I don’t care if football is the biggest sport in America and everyone and their grandmother tune in to the Super Bowl every February — I’d much rather be sitting on my couch sporting a New York Rangers jersey and watching a fast-paced game of hockey.

I know, most readers want to punt me 80 yards just for desecrating the name of their beloved sport (and don’t even get me started on my affinity for soccer, I might get death threats) but hockey is just a more exciting game to watch.

The first argument for football almost always discusses the physicality of the sport. With men slamming headfirst into each other or tackling someone at the knees, it is most certainly a sport of bone-shattering hits and frequent head injuries.

But then there’s hockey. Constant physical contact coupled with frequent fisticuffs and you’ve got yourself a sport that puts football to shame.

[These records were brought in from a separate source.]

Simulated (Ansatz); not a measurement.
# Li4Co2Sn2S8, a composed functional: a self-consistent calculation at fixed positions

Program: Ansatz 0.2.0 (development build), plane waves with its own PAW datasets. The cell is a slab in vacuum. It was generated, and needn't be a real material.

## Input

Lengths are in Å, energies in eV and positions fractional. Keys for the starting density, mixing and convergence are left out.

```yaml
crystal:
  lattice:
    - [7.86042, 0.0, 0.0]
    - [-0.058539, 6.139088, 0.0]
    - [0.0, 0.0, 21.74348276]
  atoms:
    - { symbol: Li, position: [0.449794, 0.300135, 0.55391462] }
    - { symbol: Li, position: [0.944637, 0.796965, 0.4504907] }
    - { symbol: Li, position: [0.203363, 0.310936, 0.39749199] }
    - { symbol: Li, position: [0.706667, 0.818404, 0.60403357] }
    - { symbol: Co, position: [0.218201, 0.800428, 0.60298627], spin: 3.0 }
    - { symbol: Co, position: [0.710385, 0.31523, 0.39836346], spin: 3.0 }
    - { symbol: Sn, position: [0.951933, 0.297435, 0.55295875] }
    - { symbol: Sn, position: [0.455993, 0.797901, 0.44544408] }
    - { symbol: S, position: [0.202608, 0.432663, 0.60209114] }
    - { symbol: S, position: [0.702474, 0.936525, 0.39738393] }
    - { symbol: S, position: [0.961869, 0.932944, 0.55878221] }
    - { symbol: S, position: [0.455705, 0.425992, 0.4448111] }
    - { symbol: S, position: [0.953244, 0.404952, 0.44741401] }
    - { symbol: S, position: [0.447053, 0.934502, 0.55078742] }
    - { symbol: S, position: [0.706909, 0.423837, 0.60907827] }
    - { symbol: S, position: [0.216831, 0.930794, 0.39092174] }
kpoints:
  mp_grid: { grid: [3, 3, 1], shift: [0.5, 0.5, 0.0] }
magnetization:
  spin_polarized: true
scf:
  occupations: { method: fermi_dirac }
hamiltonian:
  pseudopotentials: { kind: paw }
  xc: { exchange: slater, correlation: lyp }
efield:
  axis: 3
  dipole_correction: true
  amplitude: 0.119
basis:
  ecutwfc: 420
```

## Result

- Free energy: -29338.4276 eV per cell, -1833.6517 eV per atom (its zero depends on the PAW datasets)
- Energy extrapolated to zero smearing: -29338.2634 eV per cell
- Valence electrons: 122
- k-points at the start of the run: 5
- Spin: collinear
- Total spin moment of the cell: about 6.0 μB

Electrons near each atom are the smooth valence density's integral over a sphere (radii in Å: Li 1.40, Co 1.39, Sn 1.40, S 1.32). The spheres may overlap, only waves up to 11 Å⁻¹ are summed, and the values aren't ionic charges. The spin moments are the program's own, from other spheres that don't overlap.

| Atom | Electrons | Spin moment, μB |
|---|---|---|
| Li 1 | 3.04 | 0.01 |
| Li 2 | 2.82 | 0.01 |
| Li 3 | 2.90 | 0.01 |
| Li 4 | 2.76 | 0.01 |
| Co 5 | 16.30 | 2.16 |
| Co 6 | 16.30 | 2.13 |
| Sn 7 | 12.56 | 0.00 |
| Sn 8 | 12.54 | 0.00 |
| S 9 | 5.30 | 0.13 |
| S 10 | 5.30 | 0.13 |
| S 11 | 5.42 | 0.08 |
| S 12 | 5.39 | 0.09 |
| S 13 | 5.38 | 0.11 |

Hockey players are just tougher — they’ve got fewer teeth, more head injuries and most are smaller than football players.

I’d place my bets on Colton Orr in a fight over most football players any day.

Here’s my other problem with football — the overweight players. Find another sport (and no, Starcraft II doesn’t count) where the players are actually chubby. Football is a sport tailor-made for chubby players since the game stops every few seconds.

Hockey players are all lean muscle — some are short and some are Zdeno Chara. But there is not a single chubby hockey player out there on the ice—even the goaltenders who spend most of the game standing are still svelte.

Football is a staccato, stop-and-go sport, perfect for the average American’s attention span: a first-down attempt, then a tackle, then 45 seconds replaying the aforementioned play, then 15 seconds spent zooming in on the quarterback’s face, then 10 seconds waiting for them to actually snap the ball and the cycle continues. Rinse and repeat.

But if any of you would actually like to watch a sport, not two hours of commercials mixed with commentary, hockey is the sport for you.

The TV timeouts exist, but the NHL places strict rules upon them. No TV timeouts during an icing — and I have watched commercials get stopped in their tracks if a fight broke out during a planned break.

Also, the game can go long stretches without a stoppage in play — and most stoppages end up in pushing and shoving or flat-out punches in the face.

Blood is a frequent attendee at hockey games, and call me a violent psychopath if you wish, but that makes the game all the more exciting.

The men are wearing blades on their feet, ladies and gentleman, and as gross as this may sound, I have seen that blade injure a few players.

Blood. Fights. Nonstop play. The occasional curse word picked up by the microphone. Taunting. Stick-breaking. Name-calling. Shootouts. Slashing. Broken noses. Ripped jerseys. Hat tricks.

Hockey is greater than football.

Except Sidney Crosby. You football fans can have him.